The mainstream media is beginning to size-up the results of QE2.  And apparently it’s looking like it was all a great big monetary non-event.  This is what I said before QE2 even started, however, it looks like the damage has already been done.  QE2 didn’t monetize anything.  It didn’t cause the money supply to explode.  It didn’t really do anything except cause a great deal of confusion and generate an enormous amount of speculation in financial markets that now appears to be contributing to turmoil and strife around the globe.  But the misconceptions continue.  This weekend the NY Times tells us tells us that QE2 was ineffective mainly because it wasn’t large enough:

“WASHINGTON — The Federal Reserve’s experimental effort to spur a recovery by purchasing vast quantities of federal debt has pumped up the stock market, reduced the cost of American exports and allowed companies to borrow money at lower interest rates.

But most Americans are not feeling the difference, in part because those benefits have been surprisingly small. The latest estimates from economists, in fact, suggest that the pace of recovery from the global financial crisis has flagged since November, when the Fed started buying $600 billion in Treasury securities to push private dollars into investments that create jobs.”

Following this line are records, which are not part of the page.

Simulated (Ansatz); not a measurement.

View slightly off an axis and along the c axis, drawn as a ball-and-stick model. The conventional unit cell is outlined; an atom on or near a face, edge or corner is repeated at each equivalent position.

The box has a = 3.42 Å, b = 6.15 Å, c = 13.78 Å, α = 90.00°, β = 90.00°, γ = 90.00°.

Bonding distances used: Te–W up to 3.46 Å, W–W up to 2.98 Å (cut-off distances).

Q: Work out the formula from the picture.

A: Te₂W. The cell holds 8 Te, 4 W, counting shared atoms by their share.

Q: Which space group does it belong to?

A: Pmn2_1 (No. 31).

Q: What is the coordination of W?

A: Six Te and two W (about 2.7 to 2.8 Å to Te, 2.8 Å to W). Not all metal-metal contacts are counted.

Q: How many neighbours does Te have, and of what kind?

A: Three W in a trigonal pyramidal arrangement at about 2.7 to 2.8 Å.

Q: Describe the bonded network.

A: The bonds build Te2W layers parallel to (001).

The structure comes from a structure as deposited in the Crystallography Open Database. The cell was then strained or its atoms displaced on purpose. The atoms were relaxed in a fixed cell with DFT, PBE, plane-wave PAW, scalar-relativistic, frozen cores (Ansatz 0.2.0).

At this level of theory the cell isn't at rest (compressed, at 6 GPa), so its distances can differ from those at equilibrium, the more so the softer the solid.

They’re right that QE2 has been a disappointment.  And most certainly a monetary non-event, however, there is substantial evidence now showing that QE2’s one targeted goal – increasing inflation expectations – is working via the exact wrong channels by contributing to the surge in commodity prices (which, I suspect, will only be a temporary event).  So while it’s been a monetary non-event it’s been a substantial economic event.¹

Where the NY Times and economists like Paul Krugman (who is now saying “told ya so” after supporting QE at much larger levels) get it woefully wrong is with regards to size.  There has been a chorus of economists in recent weeks telling us that QE2’s results have been disappointing because it wasn’t large enough (they’re essentially backpedaling from previous assertions that QE2 would do something beneficial). And now that it’s becoming clear that QE2 didn’t contribute positively to economic growth these same economists are changing their tune to give the appearance that QE is not a flawed policy, but that it was merely implemented incorrectly.  This is sheer nonsense.

When I first discussed QE last August and why it would not contribute positively to economic growth I described how QE was akin to an apple salesman who can’t sell enough apples.  So, instead of altering price he merely alters the number of apples on the shelves.  Altering reserve balances at banks is perfectly analogous.  Giving the banks more reserves does nothing because banks are never reserve constrained.  But now all of the experts are trying to convince us that QE just wasn’t tried hard enough!  If only the apple salesman had put more apples on the shelves – then his sales would have improved!  No, that’s not how monetary policy works.  And as I’ve said for many many months now, this obsession with size is entirely misguided.  QE2 isn’t about size.  It is about price.

QE2 was destined to fail before it ever started.  Not because it wasn’t large enough, but because rates can’t be controlled through size.  They are controlled by targeting price.   The Fed controls the short end of the curve by setting the rate.  They do not come out at the FOMC meetings and declare that they will buy $XXXmm in reserves.  They announce that the short rate is X.XX%.

With regards to QE2 the Fed has come out and said they are going to buy back a specific number of bonds.  And the bond market has yawned at the Fed.  In fact, the bond market has spat in their face.  Long rates are higher by almost 100 bps since QE2 started and there is no evidence that QE2 is helping to spur the lending markets as the Fed might have hoped.  Can you imagine if the Fed set the overnight rate at 0.25% and the market just ignored them and took short rates right up to 1.25%?  The Fed would be mocked as a meaningless institution.  But in the case of QE2 we make all sorts of excuses about size, real rates, etc in order to shield their impotence.

Had the Fed hoped to control long rates they should have come out and directly stated their target rate.  They should have done exactly what they do at the short end – stand guard at that rate and challenge any and all speculators to move the rate.  But my guess is they don’t want to do that because they are fearful it will be viewed as a mass monetization of debt (even though the Fed can do no such thing).

¹ – The current iterations of QE are quite different from the current iterations. QE1, for instance, was likely an important and consequential policy move as it helped bolster the financial markets at a time when prices were unusually distressed.